February 16, 2018, 7 am, 36 degrees
I enjoy many early morning experiences on Fair Oaks Bridge, the boat launch ramp and areas nearby along the American River Parkway this month. My backpack, journal and camera are constant companions.
Sometimes I don’t have words to express the joy and delight of these experiences. The beauty of these quiet mornings is a far deeper experience than that act of writing words on a page or taking photos can express. I sit and listen. I watch and wonder.
“These beautiful days must enrich all my life. They do not exist as mere pictures. . . but they saturate themselves into every part of the body and live always.” John Muir
My mornings usually begin with greetings from Fair Oaks Village chickens – some still hiding in bushes or trees. Others roam the streets of the neighborhood on a search for breakfast. As I approach Fair Oaks Bridge, I wonder what colors will be painted across the sky today when clouds reflect the sunrise – shades of pink, fiery orange or gold? Will I see a curtain or a blanket of fog reflecting the colored sunlight that rolls slowly downriver?
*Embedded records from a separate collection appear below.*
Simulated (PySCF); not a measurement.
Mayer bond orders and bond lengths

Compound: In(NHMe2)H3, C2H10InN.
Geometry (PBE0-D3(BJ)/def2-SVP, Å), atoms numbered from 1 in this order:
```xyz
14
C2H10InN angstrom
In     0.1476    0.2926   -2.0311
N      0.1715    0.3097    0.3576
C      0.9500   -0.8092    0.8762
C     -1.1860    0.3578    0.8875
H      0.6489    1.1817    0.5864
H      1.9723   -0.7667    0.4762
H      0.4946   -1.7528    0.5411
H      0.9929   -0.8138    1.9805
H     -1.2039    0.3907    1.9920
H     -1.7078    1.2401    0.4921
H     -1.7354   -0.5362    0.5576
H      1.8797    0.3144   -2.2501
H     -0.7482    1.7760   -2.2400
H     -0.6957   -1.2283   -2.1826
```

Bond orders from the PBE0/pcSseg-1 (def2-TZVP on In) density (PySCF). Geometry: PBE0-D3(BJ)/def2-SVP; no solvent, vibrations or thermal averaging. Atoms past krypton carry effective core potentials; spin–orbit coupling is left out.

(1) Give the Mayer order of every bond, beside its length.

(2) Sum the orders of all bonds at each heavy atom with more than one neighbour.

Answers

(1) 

I listen for the daily quacks this determined duck as she patrols the American River. She is relentless; quacking for 10 minutes and hardly stopping long enough to take a breath. I can hear her voice far off in the distance as she swims away. I listen for the calls of seagulls and watch them soar high above me. Birds sing unseen in trees – a calliope, a whistle, and other chirps and calls I cannot describe. I often hear the chortle of the Great Blue Heron and honk of Canada Geese long before I see them. The Egret and Great Blue Heron always position themselves at different locations on the riverbank – staying far away from each other.
I see soft ripples widen in the water as the ducks and Canada Geese swim through the quiet river. I watch the graceful flights of snow white Egrets as they extend their long, soft wings and glide under Fair Oaks Bridge. Buffleheads dive in the center of the river channel and rise to the surface many yards away.
Photographs and written narratives record memories of these magical experiences – and create an understanding that wildlife undisturbed live by their own rhythms as we silently watch and wonder.